Some roses will do well on their own roots. Some won't. But there seems to be a move by nurseries these days to grow roses on their own roots where possible. You will find that older style roses, climbers, ramblers and miniatures do well like this. Hybrid Teas on the other hand can be too highly bred to perform well unless they are grafted onto a good rootstock.
I have a highly scientic method of discovering which ones do well on their own roots. I take some cuttings, and if they do well, I'm happy! If they don't do well,then you're no worse off.
If I have the choice, I take them once the summer is over. While the days are still warm, but the sap has started to dry up a little. So in the Southern Hemishere, that's usually mid March. Some people like to do their cuttings in mid summer, when sap flow is high. I have some success with that, but I find taking them at the end of the growing season, and leaving them in the ground over winter produces a higher strike rate.

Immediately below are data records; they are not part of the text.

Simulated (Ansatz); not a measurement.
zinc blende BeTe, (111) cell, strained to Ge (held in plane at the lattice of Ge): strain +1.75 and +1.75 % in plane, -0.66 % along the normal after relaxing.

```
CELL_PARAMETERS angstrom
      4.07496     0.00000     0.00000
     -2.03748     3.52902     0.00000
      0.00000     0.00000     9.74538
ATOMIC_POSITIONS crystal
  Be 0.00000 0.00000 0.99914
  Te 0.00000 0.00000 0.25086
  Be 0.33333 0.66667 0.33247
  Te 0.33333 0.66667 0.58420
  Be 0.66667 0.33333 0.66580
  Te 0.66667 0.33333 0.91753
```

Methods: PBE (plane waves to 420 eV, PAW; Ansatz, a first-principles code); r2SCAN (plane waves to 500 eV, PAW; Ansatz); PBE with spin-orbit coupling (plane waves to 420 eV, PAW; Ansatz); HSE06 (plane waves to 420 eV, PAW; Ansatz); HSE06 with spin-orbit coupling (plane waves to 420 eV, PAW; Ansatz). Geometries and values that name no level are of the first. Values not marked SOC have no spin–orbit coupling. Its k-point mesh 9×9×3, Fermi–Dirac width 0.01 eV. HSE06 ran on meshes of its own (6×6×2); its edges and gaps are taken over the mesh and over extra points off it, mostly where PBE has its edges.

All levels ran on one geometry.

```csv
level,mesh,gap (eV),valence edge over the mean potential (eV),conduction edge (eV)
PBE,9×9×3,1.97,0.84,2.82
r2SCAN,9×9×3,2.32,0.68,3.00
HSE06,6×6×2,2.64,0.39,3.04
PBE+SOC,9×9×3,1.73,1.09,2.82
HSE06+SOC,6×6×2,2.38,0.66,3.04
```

Usually, I select year old wood - each cutting wants to be about 6" long, and the thickness of a pencil with 3-4 buds on it. A lot of people advise removing the leaves - I don't find leaving them on makes it any more likely your cuttings will die.
Here's what I do slightly differently. Firstly, I take the cuttings during the full moon. Yes, it really does make a difference.
And secondly, I use what I call "willow water". Strip some bark from willow branches (any variety will do). Now soak that bark in a tub with enough water to cover the bark for a couple of days.
The willow contains a chemical that helps with root growth. If you don't have access to willow branches, then a couple of asprin will make a good substitute. Once you have taken your rose cuttings, put them in a jar of this water, and let them sit for a day.
An undisturbed corner of the garden is best - not too damp. Mix a little river sand in and plant your cuttings. And thats it...come back in the spring! With any luck, you will have new buds on the cuttings, showing that they have survived the winter.
Depending on conditions, you may get the end of your cutting beginning to form a callouse like this within a few weeks. Normally, you won't see this, as you want to leave the cuttings undisturbed until they are ready for transplanting. However, I had some cuttings that needed to be moved, so I took the opportunity to photograph their progress 8-10 weeks after taking them from the winter prunings.
This one is much further advanced. Notice that there is strong root growth from the base of the cutting. This should do well and may even possibly produce a bloom or two this summer. If you absolutely have to transplant the cuttings during this stage of development (as I did), then take great care....these new roots are very fragile, and will break off at the stem if you aren't extremely careful.
Update: These rose cuttings went on to produce a fine crop of blooms in the following summer. They were probably taken from the red climber, Dublin Bay, (although I never did make an absolutely positive id of them) and with over 30 new plants, I had more than enough to give plenty of them away to friends.